Is it possible to change the database schema or table names used by Prodigy?

I’m connecting Prodigy to an existing Postgres cluster, and I’d like to be able to access the annotations created by users in other parts of our system, ideally in conjunction with other tables that already exist for joins, etc. Currently, the table names used by prodigy (dataset, example, link as I understand) are not yet used, but to be on the safe side I’d like to give Prodigy its own namespace, or somehow add a prefix to the table names (in case we ever need those table names to mean something else). Is there any way to do this?
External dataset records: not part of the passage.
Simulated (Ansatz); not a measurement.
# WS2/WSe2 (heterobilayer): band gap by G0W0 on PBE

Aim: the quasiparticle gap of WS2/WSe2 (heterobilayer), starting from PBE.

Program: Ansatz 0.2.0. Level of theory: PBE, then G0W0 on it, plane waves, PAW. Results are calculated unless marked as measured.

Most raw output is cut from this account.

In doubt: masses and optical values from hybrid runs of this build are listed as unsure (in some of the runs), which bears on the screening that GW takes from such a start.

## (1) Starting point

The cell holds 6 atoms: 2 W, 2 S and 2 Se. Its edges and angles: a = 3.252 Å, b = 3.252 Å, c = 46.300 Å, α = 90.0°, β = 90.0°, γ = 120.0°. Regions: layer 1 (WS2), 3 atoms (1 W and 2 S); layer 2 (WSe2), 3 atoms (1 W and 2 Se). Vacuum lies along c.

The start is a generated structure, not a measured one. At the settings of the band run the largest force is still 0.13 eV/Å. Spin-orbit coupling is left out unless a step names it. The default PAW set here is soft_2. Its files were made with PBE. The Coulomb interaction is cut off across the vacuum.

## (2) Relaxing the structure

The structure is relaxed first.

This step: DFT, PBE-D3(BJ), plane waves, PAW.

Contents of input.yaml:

The source of the database model (using peewee) is included with Prodigy in components/db.py, so you can check out how it is set up there. For 100% flexibility, you can also implement your own custom Database class – see here for more details:

As long as the database methods exist and do the right thing, it's then fully up to you how you implement the logic and how the data is stored or retrieved.

Thanks @ines - I ended up finding a simple solution, it’s possible to set a default schema using the search_path setting:

_db = PostgresqlExtDatabase(
        params["database"],
        user=params["user"],
        password=params["password"],
        host=params["host"],
        options='-c search_path="prodigy"'  # use schema to separate data from core app
    )

Tables are then created as prodigy.dataset, etc.

1 Like

Hi @phdowling

Where do you get params from and how do you make sure that you use _db and how does your prodigy.json look like?

I'm having this

from playhouse.postgres_ext import PostgresqlExtDatabase
from prodigy.components.db import Database


class CustomDatabase(Database):
    def __init__(self, display_id="custom", display_name=None):
        super().__init__(
            PostgresqlExtDatabase(
                "postgres",
                user="postgres",
                password="pass",
                host="localhost",
                options='-c search_path="prodigy"',
            ),
            display_id,
            display_name,
        )

and point to CustomDatabase in prodigy_db entry point. Then I have my prodigy.json db to point to that entry point but I get the following error

AttributeError: type object 'CustomDatabase' has no attribute 'db_name'

which is odd since I extend Database from prodigy.components.db

Turns out I have to point to an instance of Database instead. So the following works by having entry point to db object

from playhouse.postgres_ext import PostgresqlExtDatabase
from prodigy.components.db import Database

_db = PostgresqlExtDatabase(
    "postgres",
    user="postgres",
    password="pass",
    host="localhost"
)
db = Database(_db, "db", "DB")

However if I add the following to PostgresqlExtDatabase

    options='-c search_path="prodigy"',

then I get an error when running prodigy

peewee.ProgrammingError: no schema has been selected to create in
LINE 1: CREATE TABLE IF NOT EXISTS "example" ("id" SERIAL NOT NULL P.

I've created a prodigy schema in the database that I connect to...

For anyone that is still having an issue setting the schema. You can set it in the prodigy.json file using the options parameter per the comments above. However, because it's JSON, you need to use double quotes instead of single and unquote the schema name.

Change

'options='-c search_path="prodigy"'

to

"options": "-c search_path=prodigy"

Your JSON file should look like this.

{
    "db": "postgresql",
    "db_settings": {
        "postgresql": {
            "dbname": "YOUR_DB_NAME",
            "user": "YOUR_USERNAME",
            "password": "YOUR_PASSWORD",
            "host": "YOUR_HOST",
            "port": "YOUR_PORT",
            "options": "-c search_path=YOUR_SCHEMA"
        }
    }
}
1 Like